As far as security goes, we have to prevent server-client request-response pairs from colliding. An NFS file handle is a short, unique identification number for a file on the server. This handle is a relatively "small" number (< 256 bytes, for example). It uniquely identifies the file across on the server, survives file renames, and persists reboots. It is a property of a file itself, and not a filename. File handles are a corollary of a stateless server. A client can keep using a file handle that it received much earlier, and it will continue to work.
We now consider implementing a file handle on top of a UNIX server. We can use the files inode number added to the device it's sitting on. Now we have a unique file handle right? Almost, but there is something that isn't quite right. In UNIX, if you delete a file and create a new one, the two might have the same inode number. To fix this, UNIX also adds an incremental serial number (stored in the inode) to the file handle. This guarantees the file handle is unique and that NFS clients won't get confused by recreating files.
We can see in Figure 3 above that to do an open, we pass the request to the NFS server, which constructs a file handle and sends it back. To do read and writes, we use the given file handle. Open gives you file handles, and read or write uses them.
Have we already seen file handles in UNIX? They are very close to the idea of file descriptors, but not quite the same. The difference is that processes can share file handles, but not file descriptors. Twenty different processes can share the same file handle. They are ultimately meant for communication between kernels, not between applications.
Consider several different clients, each with it's own collection of user IDs and usernames.
The user "joe" has an account on clients 1 and 3, but not on client 2. In contrast, eggert has an account on all three clients. The clients connect to a server that contains files owned by both eggert and joe. Associated with each file is a set of permissions. We need some way of enforcing these individual permissions, and the method we use has to work on each of the clients.
In original NFS, each file is associated with a number and an access control list. Requests and responses sent over the wire use only user IDs. That means this approach requires that all clients agree on the mapping between usernames and user IDs.

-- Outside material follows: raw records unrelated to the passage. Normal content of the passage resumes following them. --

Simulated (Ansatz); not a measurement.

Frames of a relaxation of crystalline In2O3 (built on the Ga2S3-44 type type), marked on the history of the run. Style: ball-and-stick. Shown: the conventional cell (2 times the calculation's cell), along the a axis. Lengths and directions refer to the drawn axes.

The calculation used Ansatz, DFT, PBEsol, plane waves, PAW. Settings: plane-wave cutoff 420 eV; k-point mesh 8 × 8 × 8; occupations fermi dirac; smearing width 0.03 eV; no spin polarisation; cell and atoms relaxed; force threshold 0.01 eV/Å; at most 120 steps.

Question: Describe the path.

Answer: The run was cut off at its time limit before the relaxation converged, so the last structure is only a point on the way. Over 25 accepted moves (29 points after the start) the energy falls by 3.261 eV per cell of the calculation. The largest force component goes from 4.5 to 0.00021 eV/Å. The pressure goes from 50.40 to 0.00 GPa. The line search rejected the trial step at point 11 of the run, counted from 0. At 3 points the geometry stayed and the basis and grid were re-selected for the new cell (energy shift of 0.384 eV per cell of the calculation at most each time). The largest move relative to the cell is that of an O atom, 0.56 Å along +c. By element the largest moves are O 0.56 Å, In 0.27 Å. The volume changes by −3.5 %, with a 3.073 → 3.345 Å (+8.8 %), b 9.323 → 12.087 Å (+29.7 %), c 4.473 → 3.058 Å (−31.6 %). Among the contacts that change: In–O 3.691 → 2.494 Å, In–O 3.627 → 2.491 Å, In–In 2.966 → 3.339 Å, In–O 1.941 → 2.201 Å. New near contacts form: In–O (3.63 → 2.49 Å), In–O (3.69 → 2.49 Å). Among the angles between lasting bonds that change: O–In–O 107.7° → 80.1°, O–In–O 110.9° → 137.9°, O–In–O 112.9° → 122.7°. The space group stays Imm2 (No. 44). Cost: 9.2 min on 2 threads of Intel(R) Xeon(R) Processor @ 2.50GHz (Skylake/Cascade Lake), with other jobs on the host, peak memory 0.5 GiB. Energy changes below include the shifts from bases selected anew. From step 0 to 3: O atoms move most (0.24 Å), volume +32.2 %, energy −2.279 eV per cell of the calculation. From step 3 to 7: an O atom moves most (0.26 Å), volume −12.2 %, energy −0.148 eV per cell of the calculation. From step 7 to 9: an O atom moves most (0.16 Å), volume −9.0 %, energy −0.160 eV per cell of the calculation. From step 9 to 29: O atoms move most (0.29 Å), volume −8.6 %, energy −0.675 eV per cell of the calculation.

NFSv3, the most popular form of NFS these days, requires that the clients and the server use the same password database (at least to the extent that the uid-uname mapping must be shared).
The obvious fix to this limitation is to send usernames over the wire instead of user IDs. The downside of this approach is that names are larger and take up more space on the network. This approach is a little bit slower, but more flexible, and is supported by NFSv4. This is obviously not the only security problem in NFS, but it is a little problem indicative of the hassles that come up when you start dealing with NFS and security at the same time.
Authentication provides much bigger problems for NFS security. Fundamental to the notion of security is that once you've authenticated yourself to the client, the the client trusts you. The client can start doing operations on your behalf with the server. The problem with this is that the weakest client controls security level of overall system. This means that NFS-like systems scale horrible, since they suffer from the weakest link situation. To counteract this effect, NFS and similar systems tend to be used in small protected environments, domains that are managed by a single set of sysadmins, for example.
An example of an often used NFS environment consists of a server room with several NFS servers and clients. However, outsiders are not allowed to use NFS. It lives in a firewalled environment, and you don't have to worry about security as much. You still have to protect against remote access, but you don't have to worry about outsiders snooping in on the network. In this case, you also have to assume that people can't take over the clients on your machines. That is, the client operating systems are trusted. In summary, we have a well managed environment, we don't want NFS to introduce any more security problems than we already have.
Suppose we want to use NFS in a wider environment (over the Internet). We don't want to have millions of users, just a few hundred. Clients and servers will be widely separated. If we want to run NFS in this environment, what we've talked about so far doesn't work. It's easy for pirates to snoop packets and pretend to be a client.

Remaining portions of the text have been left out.